Brown butter, or beurre noisette, is the result of natural separation through heat of butter into butterfat and milk solids. The milk solids sink to the bottom of the pan, where they continue to toast, developing a warm, nutty flavor and a golden-brown hue.
Beurre noisette, the French term for brown butter, translates to hazelnut butter—a nod to the sauce’s color, which resembles toasted pecans or hazelnuts. In French cuisine, beurre noisette is a basic butter sauce for everything, from vegetables to fish and omelets. Browned butter can also incorporate into many pastries and baked goods.
5 Ways to Use Brown Butter
Brown butter is a flexible, flavorful sauce that can take various dishes to the next level.
- 1. Pasta. Brown butter, combined with an optional squeeze of lemon juice for added brightness and fried sage for texture and aroma, is the ideal simple, minimalist sauce for pasta like butternut squash ravioli.
- 2. Baked goods. Swap brown butter in any recipes that call for melted butter, like chocolate chip cookie recipes, pancakes, madeleines, financiers, or add to frostings and glazes.
- 3. Side dishes. Dress crisp, caramelized vegetables with brown butter, or fold the warm sauce into mashed potatoes for additional flavor.
- 4. Roasts. Pour brown butter over a fillet of fish before a low-and-slow roast in the oven.
- 5. Snacks. Drizzle brown butter over popcorn for a warm, sophisticated complement to sweet or salty toppings.
Brown Butter vs. Regular Butter: What Is the Difference?
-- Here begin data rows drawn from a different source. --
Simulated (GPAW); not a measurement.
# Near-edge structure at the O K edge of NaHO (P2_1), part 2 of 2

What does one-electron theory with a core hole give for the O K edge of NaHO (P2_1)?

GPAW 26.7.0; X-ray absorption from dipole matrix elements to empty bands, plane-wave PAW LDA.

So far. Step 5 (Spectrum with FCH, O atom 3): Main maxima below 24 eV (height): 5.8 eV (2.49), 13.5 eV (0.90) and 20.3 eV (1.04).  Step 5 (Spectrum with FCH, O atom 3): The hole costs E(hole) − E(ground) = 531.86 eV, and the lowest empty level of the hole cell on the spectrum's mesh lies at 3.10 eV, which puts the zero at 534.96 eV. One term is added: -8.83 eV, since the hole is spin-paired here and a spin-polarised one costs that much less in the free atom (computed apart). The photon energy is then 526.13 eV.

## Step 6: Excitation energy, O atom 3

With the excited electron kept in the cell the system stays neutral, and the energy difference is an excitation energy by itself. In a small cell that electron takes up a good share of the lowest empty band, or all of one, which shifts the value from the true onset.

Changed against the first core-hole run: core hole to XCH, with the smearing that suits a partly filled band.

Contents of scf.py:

Brown butter is simply regular butter—a stable emulsion of the butterfat and milk solids in milk and cream—that has been cooked past its melting point. Clarified butter, also known as ghee, is also a byproduct of this process, with the milk solids strained out instead of being allowed to caramelize and reincorporated.
How to Make Brown Butter
Browning butter is an easy process that takes only minutes to complete. You’ll need a stick of unsalted butter, a small saucepan, and a utensil to stir the butter as it browns.
- Melt butter in pan. Melt one stick of unsalted butter in a small saucepan over low heat, stirring occasionally.
- Stir. Once the butter is melted and begins to bubble and foam, stir continuously to ensure none of the milk solids—those little brown bits that appear as the butter melts—burn as they settle on the bottom of the pan.
- Wait for the color change. Lower heat if necessary, and wait for the butter to become a warm shade of golden brown, with an undeniably nutty aroma. Remove from heat immediately.
- Transfer and cool. Transfer the brown butter to a heatproof bowl. Allow the butter sauce to reach room temperature before using.